Scrape Twitter API without authentication using Nitter.

These details have not been verified by PyPI

Project links

Project description

Nitter Scraper

This library is a work around for anyone who enjoyed the simplicity of the twitter-scraper library and needs a quick replacement until it comes back up. Nitter Scraper leverages running a docker instance of nitter to scrape tweets and profile information. I attempted to make the api work as closely as possible to the original to minimize refactoring of other projects.

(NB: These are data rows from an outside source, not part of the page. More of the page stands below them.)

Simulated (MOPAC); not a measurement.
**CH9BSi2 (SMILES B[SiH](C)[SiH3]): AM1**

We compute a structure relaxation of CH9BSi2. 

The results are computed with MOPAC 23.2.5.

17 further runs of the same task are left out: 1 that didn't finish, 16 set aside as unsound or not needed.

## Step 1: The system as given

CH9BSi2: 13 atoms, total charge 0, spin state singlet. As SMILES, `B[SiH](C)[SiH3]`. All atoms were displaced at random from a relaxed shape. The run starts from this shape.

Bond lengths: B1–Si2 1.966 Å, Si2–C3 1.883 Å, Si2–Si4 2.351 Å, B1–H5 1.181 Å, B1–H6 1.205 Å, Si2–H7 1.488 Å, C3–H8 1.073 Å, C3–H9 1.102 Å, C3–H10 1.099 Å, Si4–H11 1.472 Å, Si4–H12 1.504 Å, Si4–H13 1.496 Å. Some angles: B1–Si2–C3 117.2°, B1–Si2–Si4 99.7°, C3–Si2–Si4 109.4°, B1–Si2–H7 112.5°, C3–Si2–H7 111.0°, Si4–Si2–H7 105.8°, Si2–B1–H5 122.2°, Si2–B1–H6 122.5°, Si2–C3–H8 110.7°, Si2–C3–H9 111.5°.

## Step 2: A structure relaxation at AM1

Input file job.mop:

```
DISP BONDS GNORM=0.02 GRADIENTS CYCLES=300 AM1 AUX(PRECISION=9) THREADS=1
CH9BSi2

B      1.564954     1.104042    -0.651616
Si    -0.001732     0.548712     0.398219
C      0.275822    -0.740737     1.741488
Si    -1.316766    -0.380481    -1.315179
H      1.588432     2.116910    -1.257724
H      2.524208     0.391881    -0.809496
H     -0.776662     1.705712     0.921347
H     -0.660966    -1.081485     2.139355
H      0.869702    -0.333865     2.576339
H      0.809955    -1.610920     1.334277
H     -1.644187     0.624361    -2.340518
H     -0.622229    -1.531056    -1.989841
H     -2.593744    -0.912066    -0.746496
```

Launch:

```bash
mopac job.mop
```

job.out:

Use Nitter Scraper with docker

If you have docker installed you can use the NitterDockerContainer manager. It takes care of starting/stoping a local nitter docker container and provides the address to scrape from. If you don't use the NitterDockerContainer the get_tweets and get_profile methods will resolve to scraping from https://nitter.net

from nitter_scraper import NitterDockerContainer, get_tweets

with NitterDockerContainer(host="0.0.0.0", port=8008) as nitter:
    for tweet in get_tweets("dgnsrekt", address=nitter.address):
        print(tweet.json(indent=4))

Prerequisites

Docker
Python ^3.7

Run the examples.

git clone git@github.com:dgnsrekt/nitter_scraper.git
cd nitter_scraper
poetry install
poetry shell

Add twitter usernames to the example.txt delimited by newlines.

Docker must be properly installed to run the examples with the NitterDockerContainer context manager.

Run profile scraping example

python3 example_profile.py

Run tweet scraping example

python3 example_tweet.py

Profile & Tweet objects

The Profile and Tweet classes inherit from pydantic's BaseModel. This makes it easy to convert to a dict or json.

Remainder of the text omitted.